[rllib] Improve error message for bad envs, add remote env docs (#4044)

* commit * fix up rew
2026-07-04 10:29:45 +08:00 · 2019-02-18 01:28:19 -08:00
parent b78d77257b
commit f8bef004da
2 changed files with 12 additions and 2 deletions
@@ -115,6 +115,8 @@ Vectorized

 RLlib will auto-vectorize Gym envs for batch evaluation if the ``num_envs_per_worker`` config is set, or you can define a custom environment class that subclasses `VectorEnv <https://github.com/ray-project/ray/blob/master/python/ray/rllib/env/vector_env.py>`__ to implement ``vector_step()`` and ``vector_reset()``.

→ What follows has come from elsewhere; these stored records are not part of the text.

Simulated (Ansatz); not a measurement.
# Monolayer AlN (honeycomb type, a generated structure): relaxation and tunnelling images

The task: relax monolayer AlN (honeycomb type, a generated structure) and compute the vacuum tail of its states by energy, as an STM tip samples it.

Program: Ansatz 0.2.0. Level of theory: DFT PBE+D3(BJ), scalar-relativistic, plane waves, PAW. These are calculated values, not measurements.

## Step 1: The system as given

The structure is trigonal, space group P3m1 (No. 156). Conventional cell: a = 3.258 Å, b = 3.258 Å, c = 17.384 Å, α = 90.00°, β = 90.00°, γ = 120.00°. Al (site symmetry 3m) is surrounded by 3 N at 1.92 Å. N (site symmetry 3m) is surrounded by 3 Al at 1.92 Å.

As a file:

+Note that auto-vectorization only applies to policy inference by default. This means that policy inference will be batched, but your envs will still be stepped one at a time. If you would like your envs to be stepped in parallel, you can set ``"remote_worker_envs": True``. This will create env instances in Ray actors and step them in parallel. These remote processes introduce communication overheads, so this only helps if your env is very expensive to step.
+
 Multi-Agent and Hierarchical
 ----------------------------

@@ -3,6 +3,7 @@ from __future__ import division
 from __future__ import print_function

 import logging
+import numpy as np

 import ray
 from ray.rllib.utils.annotations import override, PublicAPI
@@ -111,9 +112,16 @@ class _VectorizedGymEnv(VectorEnv):
    def vector_step(self, actions):
        obs_batch, rew_batch, done_batch, info_batch = [], [], [], []
        for i in range(self.num_envs):
-            obs, rew, done, info = self.envs[i].step(actions[i])
+            obs, r, done, info = self.envs[i].step(actions[i])
+            if not np.isscalar(r) or not np.isreal(r) or not np.isfinite(r):
+                raise ValueError(
+                    "Reward should be finite scalar, got {} ({})".format(
+                        r, type(r)))
+            if type(info) is not dict:
+                raise ValueError("Info should be a dict, got {} ({})".format(
+                    info, type(info)))
            obs_batch.append(obs)
-            rew_batch.append(rew)
+            rew_batch.append(r)
            done_batch.append(done)
            info_batch.append(info)
        return obs_batch, rew_batch, done_batch, info_batch